The State Department's top spokesman on Tuesday denounced China's ongoing atrocities against the Uyghur Muslims, citing "jarring" new photos and other evidence published by an international media consortium including USA TODAY.
"We are appalled by the reports and the jarring images" of China's internment camps in Xinjiang, the spokesman, Ned Price, said at the State Department's press briefing Tuesday.
"This new reporting further adds to an already damning body of evidence of the PRC's atrocities in Xinjiang," he said, referring to the People's Republic of China.
His remarks come after USA TODAY and other global media outlets reported on a trove of secret files and photographs that paint a stark picture of China's detention and internment of the Uyghur Muslims and other ethnic minorities.

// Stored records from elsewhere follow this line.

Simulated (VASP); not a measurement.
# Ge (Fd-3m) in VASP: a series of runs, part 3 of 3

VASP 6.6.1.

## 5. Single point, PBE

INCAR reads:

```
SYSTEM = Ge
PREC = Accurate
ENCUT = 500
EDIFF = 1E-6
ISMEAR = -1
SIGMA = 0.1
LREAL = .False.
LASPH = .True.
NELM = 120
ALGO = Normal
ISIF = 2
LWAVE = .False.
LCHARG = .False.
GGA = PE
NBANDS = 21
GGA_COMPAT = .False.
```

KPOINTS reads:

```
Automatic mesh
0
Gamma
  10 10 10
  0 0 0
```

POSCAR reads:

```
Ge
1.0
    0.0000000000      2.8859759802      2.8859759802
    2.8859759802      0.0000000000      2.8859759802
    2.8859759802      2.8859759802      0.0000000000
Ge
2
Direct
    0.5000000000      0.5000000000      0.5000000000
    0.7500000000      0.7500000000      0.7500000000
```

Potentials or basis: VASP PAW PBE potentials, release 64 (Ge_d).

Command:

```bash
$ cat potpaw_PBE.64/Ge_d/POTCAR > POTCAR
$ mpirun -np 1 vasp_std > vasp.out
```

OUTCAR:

The files include more than 5,000 photos of what appear to be Uyghur people taken at police facilities – essentially mug shots – along with images from inside a detention center in Xinjiang. According to a U.S.-based China researcher, Adrian Zenz, the files were obtained by a hacker who took them from the computer systems of two local police agencies in China. The hacker then gave the files to Zenz, who analyzed them and shared them with the news organizations.
Subscriber exclusive: Inside China's secret Uyghur detention system
The files also include transcribed speeches attributed to two high-level Chinese Communist Party officials, according to Zenz.
In the speech text, verified by an independent translator for USA TODAY, one of the men urges local officials to treat members of targeted ethnic groups as hardened criminals: to be arrested on sight, to be shackled if necessary, and, for any detainees who might try to escape, to be shot.
The new disclosures prompted outrage in other world capitals as well – and anguish among the Uyghur diaspora.
"This is not something to be ignored, nor is it anything to remain silent about," Germany's Foreign Minister Annalena Baerbock said Tuesday.
Baerbock's office said she raised the "shocking reports and new evidence of very serious human rights violations in Xinjiang" with her Chinese counterpart during an hour-long video conference on Tuesday, in which she also called for "a transparent investigation."
A visit by the United Nations
As the Xinjiang police file reports were being published by USA TODAY and other media around the world, a visit to the region by the UN's high commissioner for human rights, Michelle Bachelet, was getting under way.
In London, the U.K.'s foreign secretary Liz Truss denounced the new details of China's human rights violations in Xinjiang, and called on China to give the UN team "unfettered access to the region."
Chinese officials dismissed the new revelations as full of "lies and rumors."
It's "the latest example of the anti-China forces’ smearing of Xinjiang," Foreign Ministry spokesman Wang Wenbin said Tuesday at a press briefing in Beijing.
"The lies and rumors they spread cannot deceive the world, nor can they hide the fact that Xinjiang enjoys peace and stability, its economy is thriving and its people live and work in peace and contentment," he said.
Chinese officials have portrayed detention centers as "vocational education and training centers" – benevolent, state-run schools designed to help stamp out extremism. Zenz and others say they are internment facilities, designed to stamp out Uyghur identity and culture.
Wang declined to say whether Bachelet's team would be able to visit the so-called vocational centers or to interview Uyghur "trainees" while they are in Xinjiang.
"This visit is a trip to enhance mutual understanding and cooperation, as well as to clarify misinformation," he said. He said Bachelet will have "extensive exchanges with people from all walks of life during her visit to China."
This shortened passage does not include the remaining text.